Monday, February 5, 2007

When life knocks you on your ass get up and knock back!

There are days when you know before setting one foot out of bed the day would be better spent in bed. God knows I've had plenty of those lately but you cannot lie curled up on the floor in the fetal position in a pile of your own filth. Look how well that worked for Howard Hughes...anyhoo, I digress..life's hard and its full of blind-siding knocks all we can do is learn from them and move on. That sounds simple especially when lifes so much more complicated, let me know how you deal with the hard knocks of life...Andie

9 comments:

Anonymous said...

ello aunty! reali lovin the site hun keep up the good work and expect to c alot more of me and my comments here lol!! love u xxxxx

Anonymous said...

So, here's my question:

How do you make friends with someone who says keep in touch let me know when you're around, and then doesn't know how to communicate?

Andie's Blog said...

First you have to ask yourself is this person worth the effort? I say this because in this ipod,internet,fast food world that we live in everything moves fast and you want someone whose actually going to be a friend to give you some stability in an unstable world. Most people don't consider this but human beings are pack animals. We need contact with others it's what keeps us human but I digress.

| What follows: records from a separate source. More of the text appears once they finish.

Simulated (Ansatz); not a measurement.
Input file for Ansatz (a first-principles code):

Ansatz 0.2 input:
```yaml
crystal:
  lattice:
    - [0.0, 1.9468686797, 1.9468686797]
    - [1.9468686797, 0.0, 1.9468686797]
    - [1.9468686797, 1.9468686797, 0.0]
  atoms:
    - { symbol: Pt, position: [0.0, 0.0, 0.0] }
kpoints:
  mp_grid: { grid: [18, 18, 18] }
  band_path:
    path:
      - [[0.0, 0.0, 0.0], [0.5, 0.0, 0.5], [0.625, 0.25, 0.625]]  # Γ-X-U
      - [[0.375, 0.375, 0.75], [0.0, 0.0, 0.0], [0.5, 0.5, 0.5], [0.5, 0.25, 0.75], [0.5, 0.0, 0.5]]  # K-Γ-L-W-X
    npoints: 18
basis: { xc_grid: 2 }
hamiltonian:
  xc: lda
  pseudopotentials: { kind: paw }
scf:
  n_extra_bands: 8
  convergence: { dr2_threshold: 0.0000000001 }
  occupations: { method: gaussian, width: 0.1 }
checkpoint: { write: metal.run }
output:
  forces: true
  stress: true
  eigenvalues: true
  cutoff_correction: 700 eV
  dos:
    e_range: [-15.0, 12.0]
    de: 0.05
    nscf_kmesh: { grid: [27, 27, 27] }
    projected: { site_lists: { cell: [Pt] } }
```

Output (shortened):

If this isn't the case and this person is just a passing car on the road of life then keep it casual and contact this person when you feel like it but don't count on them for anything...not even something as simple as keeping a coffee date, life's too short to waste even a nanosecond on someone whose not willing to meet you half way.

Anonymous said...

I have a question at some may bawk at but here goes. I am currently involved with two men and one knows about the other but the other one lets call him kevin doesnt know about dylan. I love them both they each bring something to the table and I don't want to hurt anyone but I know this cannot go one forever what should I do?

Anonymous said...

Life is knocking the shit out of me at the moment Andie. I'm 28 single and in love with a woman who lives in another country and happpens to be married to a violent man that she's in the process of getting away from with her two children. I feel helpless to do anything to help her in her current situation and wonder if walking away until she's been able to straighten out her life is the best thing to do but I worry about her thinking that I'm cutting and running and thats the last thing I would be doing. I don't know what to do and I'm losing sleep over it, please help me!

Anonymous said...

Hi Andie my boyfriend Sam and I both decided to write to you to help us settle our arguement. I just found out that I'm pregnant and I'm not ready to be a mother I'm only 17 and have a scholarship waiting for me when I finish high school. I love Sam but I feel it in my bones that keeping it would be the wrong thing to do. What do you think? Hi Andie this is Sam and Becky has a lot of valid points but at the end of the day its our child growing inside her how do we have the right to snuff it out like that? I come from a big family and my parents got married and had my brother when they were the age me and Beck are now. It wasn't easy for them but they made it work and my families willing to do whatever needs to be done to help us out make her see reason will you?

Andie's Blog said...

Some people may say that you're having your cake and eating it as well Pauline but I wouldn't be one of them. It's hard enough dealing with one man let alone two most of them are completely lost when it comes to women and the same could be said about us. Sooner or later you're going to have to decide which of these men you love the most,which of them do you feel safest with and which one can you rely on the most? Those are just a few questions to ask yourself. As you as yourself this cannot go on forever. Do the right thing and give your situation some serious thought good luck.

Andie's Blog said...

Jackson my heart goes out to you. Long distant relationships are difficult at best throw in a marriage and children and it adds to the strain but nothing in life is easy and if you truly love this woman then do your best to be her friend for now. Once her life is sorted and she's out of her violent marriage the two of you can be a couple but for now be there for her, be her friend. I wish the both of you the best of luck its a tough situation.

Andie's Blog said...

Sam and Becky, you're in a tight spot..talk about stating the obvious I know but this is a votitile subject at best. The main thing that you two have to consider are all options and what you can and cannot cope with. You both are very young and having a child is difficult for people much older then you believe me I'm speaking from experience. The bottom line is it's her body and her decision as to what she decides whether to terminate or carry to term. Either way she's going to need your support more then ever and if you truly love her you'll stand by her no matter what decision she makes. Therefore Becky wins the arguement Sam, so buy her something nice.I wish you both the best no matter what you decide.